This 2020 article appears to make no explicit mentions of SATELLITE data.

The title “Record warming at the South Pole during the past three decades” appears to be challenged by satellite data. The authors actually attribute natural variability to this warming, but their natural explanation leaves me frigid-cold, because the South Pole is normally dry and is always very far from the Weddell Sea. Moreover they don’t mention their natural causation notion in their title, leading most to likely assume the paper is confirming emissions based warming.

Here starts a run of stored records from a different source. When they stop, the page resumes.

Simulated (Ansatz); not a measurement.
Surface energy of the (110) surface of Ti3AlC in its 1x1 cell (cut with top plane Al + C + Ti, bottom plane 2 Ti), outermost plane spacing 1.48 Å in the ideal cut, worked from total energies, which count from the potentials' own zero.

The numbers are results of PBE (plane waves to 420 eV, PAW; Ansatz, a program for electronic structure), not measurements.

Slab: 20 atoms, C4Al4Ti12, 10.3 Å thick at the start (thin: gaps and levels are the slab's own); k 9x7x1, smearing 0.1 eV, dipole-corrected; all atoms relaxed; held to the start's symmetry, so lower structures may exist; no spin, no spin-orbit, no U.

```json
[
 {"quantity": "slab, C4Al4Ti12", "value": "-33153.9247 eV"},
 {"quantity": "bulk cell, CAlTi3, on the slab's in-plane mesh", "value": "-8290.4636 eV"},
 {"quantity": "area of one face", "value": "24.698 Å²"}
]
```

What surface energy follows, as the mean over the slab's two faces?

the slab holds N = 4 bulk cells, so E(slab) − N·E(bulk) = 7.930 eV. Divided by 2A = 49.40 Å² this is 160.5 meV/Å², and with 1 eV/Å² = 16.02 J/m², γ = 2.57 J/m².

If only more scientists could focus on the satellite coverages, and de-couple from the anthropogenic models, then perhaps something worthwhile could be explored and advanced with lightning speed. I mentioned that the sea ice record doesn’t show the whole world is cooling (yet). But the epic swings in ice extent recently, across both poles now, seem anomalous also. Ultimately a scientist would like to get to the bottom of the question of whether or not these polar patterns are natural, and if so, what makes them tick? Or are there behind-the-scenes struggles in regard to those sea ice charts? We could help by asking lawmakers to ensure that robust quality assurance and quality control practices are enshrined in every organization of relevance, including NOAA and NASA.

Sea ice and air temperature are related, and as hinted above, the temperature records from satellite sources tell a different story than the NASA GISS temperature record. The recent comparison below is built on typical standardization of three independent time series of global annual temperature. For NASA GISS (red), that’s nominally from surface temperatures but again I had to work from their anomaly convention. I’m very much a fan of the full atmosphere and so I’m comparing that Nasa series to the UCAR global temperature trend (black) for the same time frame. Finally, I’ve included the ECMWF series for surface temperature (cyan). It is interesting that the UCAR and ECMWF series have almost identical trends. And the NASA GISS trend is twice as steep as those two. All of these cannot be right.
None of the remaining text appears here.